A taxing situation persists

The HST versus GST-PST question has been settled in favour of getting rid of the HST.

The HST versus GST-PST question has been settled in favour of getting rid of the HST. Unfortunately for a truly democratic tax scheme to be implemented, it was the wrong question in the first place.

I am willing to pay taxes to a representative government that use such taxes for important social applications. This should be an obvious list of police, firefighters, health workers in all knowledge and skills areas, educators from pre-school through to university level, and the many others that keep our society running in a healthy and safe manner.

The taxes I mainly object to are those used to bail out or provide benefits to corporations that theoretically are operating on a capitalist system of success or failure having their natural consequences.

The HST or PST-GST question was simply asking ourselves in which manner we preferred to tax ourselves. The question should more correctly be, “Do we wish to tax ourselves more, or should corporate profits be taxed more?” Corporations have had their taxes reduced significantly over the past several decades. While it is true that personal income taxes have also decreased, it has been with other costs attached.

What has happened in general is that the rich have been getting richer and the rest of us have seen stagnant incomes, while service fees have increased, and access to services has decreased. These regressive fees have a much harder impact on the poor in society than they do on the wealthy, and the impact of reduced social services for the poor can be devastating.

In societies where there are large inequalities in wealth, with the top very small per cent controlling most of the wealth (as is now the case in the U.S., with Canada following suit), and the rest of us making do with the rest, there is also a large democratic gap (corporations dominate the political parties) and a large social demographic gap (poorer health, higher infant mortality et al).

Democracy would be much healthier if the corporations were taxed and a progressive income tax was implemented for the very wealthy in order that income is shared in a socially responsible way.

The arguments are presented that corporations and their management made their wealth and they deserve to keep it. Yes, they do have legal title to it, but then again it is the wealthy who write the majority of economic rules, including the transnational trade agreements that people in general have no say in how they are structured. That wealth is based on many other factors than the entrepreneurial spirit.

It is based on the knowledge, labour, and skills of those working for the company. It is based on the combined knowledge and skills of many generations who have come before them and provided them with a healthy society and a technical skill set in which to pursue their own economic goals.
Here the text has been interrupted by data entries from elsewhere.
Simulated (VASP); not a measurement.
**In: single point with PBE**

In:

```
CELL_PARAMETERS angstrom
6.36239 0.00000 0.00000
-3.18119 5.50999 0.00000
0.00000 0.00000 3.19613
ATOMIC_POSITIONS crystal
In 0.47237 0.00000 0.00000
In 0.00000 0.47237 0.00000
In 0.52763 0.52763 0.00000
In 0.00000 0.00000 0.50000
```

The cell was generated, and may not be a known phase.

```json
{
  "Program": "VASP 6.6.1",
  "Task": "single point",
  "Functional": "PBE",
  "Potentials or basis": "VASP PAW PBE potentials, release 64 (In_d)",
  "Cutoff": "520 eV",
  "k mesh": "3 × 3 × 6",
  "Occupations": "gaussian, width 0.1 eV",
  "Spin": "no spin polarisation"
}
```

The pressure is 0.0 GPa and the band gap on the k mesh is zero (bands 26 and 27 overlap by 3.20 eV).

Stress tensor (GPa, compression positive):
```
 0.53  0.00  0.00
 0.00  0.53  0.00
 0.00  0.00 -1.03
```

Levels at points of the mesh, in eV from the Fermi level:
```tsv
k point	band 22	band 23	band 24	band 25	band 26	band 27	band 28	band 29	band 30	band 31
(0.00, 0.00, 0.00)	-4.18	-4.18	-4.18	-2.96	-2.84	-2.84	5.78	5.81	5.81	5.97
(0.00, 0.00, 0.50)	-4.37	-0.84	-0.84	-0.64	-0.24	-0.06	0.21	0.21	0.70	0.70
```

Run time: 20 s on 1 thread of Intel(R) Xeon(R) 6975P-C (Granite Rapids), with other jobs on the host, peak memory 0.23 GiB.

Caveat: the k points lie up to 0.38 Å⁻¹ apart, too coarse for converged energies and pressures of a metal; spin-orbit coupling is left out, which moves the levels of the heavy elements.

Corporate wealth does not translate into a general improvement in society. Certainly it translates into good economic statistics, but statistics can be manipulated or chosen to display many different characteristics of an economy.

If we are given the chance again, the vote should be based choosing between taxing the income of the general population, or taxing the wealth of the large corporations and their management more. A reprise of any sales tax or services tax or value-added tax question is simply arguing about which way the majority of us wish to have ourselves taxed.